There are many laws regarding pet ownership and for good reason, if not involving an invasive species there's also animal cruelty issues. Pandas and other exotic animals need specialized care which a typical vet will not be able to provide. And that's if they aren't dangerous. Then there's the puppy mills, which is a huge issue on its own.
The puppy mills aren't running ads, they're using Groups and doing their advertising on the comments sections of local animal shelters. It's grotesque.
A post will be like "Meet Billy, he's been here at the shelter for 2 years," get a few sympathy comments and be followed up with a "look, we have puppies for sale!"
All existing pandas are owned by the PRC so the chance of somebody selling a panda for real, vs selling some sort of panda themed toy/book/etc, is virtually nil. No human would make this mistake; their filter is braindead.
Pythons, on the other hand, are often (illegally) sold, and can be extremely difficult to eradicate as an invasive species. Florida's Everglades are in trouble because people buy Burmese pythons and release them when they grow too big to handle.
That's not to defend Facebook's approach to ad management whatsoever. I definitely agree that it is far too blunt a tool for the problem.
Pretending the problem doesn't exist, however, because one example is unlikely is just intellectually dishonest.
That is true that the python trade is somewhat problematic and is accordingly regulated, but there are also a lot of people who are legally selling pythons on facebook and evidently don't get banned for it. Search "facebook python breeder" and they're easy to find. My conclusion is that the filtering system is totally and inexplicably capricious. A braindead computer program making indefensible decisions that it probably can't even justify to facebook employees themselves, let alone to the people it's banning. Maybe mentioning pythons or pandas alone would be fine, but both together gets you classified as an exotic smuggler dealing in literal bears? Who knows. Probably not even facebook knows.

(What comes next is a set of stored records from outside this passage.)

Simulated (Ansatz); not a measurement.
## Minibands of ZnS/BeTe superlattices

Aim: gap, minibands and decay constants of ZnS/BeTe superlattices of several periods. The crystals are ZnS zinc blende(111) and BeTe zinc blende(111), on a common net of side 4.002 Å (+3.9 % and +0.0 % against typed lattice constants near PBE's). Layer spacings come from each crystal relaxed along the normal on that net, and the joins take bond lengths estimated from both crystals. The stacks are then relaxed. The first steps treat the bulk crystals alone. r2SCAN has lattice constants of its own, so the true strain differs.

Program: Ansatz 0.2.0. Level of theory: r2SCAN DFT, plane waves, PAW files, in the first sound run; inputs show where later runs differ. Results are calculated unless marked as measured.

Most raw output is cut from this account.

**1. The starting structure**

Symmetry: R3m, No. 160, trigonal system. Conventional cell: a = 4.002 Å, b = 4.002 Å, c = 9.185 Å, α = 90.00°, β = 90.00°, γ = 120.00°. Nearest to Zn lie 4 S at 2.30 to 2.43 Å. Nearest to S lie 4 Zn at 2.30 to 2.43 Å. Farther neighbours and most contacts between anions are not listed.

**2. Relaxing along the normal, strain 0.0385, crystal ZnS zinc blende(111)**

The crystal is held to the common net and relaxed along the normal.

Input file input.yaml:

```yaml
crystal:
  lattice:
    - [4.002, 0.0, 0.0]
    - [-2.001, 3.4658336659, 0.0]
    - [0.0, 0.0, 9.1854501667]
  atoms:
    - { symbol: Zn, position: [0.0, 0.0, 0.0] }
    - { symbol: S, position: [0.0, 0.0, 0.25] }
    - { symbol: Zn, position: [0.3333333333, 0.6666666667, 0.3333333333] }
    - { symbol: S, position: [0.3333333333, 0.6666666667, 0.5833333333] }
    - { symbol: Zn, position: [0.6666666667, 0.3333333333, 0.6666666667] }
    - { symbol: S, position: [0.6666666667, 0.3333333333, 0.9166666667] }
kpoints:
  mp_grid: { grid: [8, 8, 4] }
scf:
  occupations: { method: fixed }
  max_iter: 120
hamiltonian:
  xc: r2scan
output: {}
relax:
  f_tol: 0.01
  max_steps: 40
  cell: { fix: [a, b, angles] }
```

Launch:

Also it can be difficult to reliably distinguish between an individual passing on a pet, a properly licensed breeder selling animals, and a bad actor doing the same (selling exotic animals, being an unlicensed breeder in jurisdictions where this is not permitted (generally or for particular animals), etc.). For this reason many advertising companies simply have a blanket ban on advertising any animal trading. Being more selective potentially leaves them open to legal issues if the selection process makes a bad decision and lets something illegal through, and that risk is not worth taking in order to allow (and therefore take a cut from) the more legitimate trade.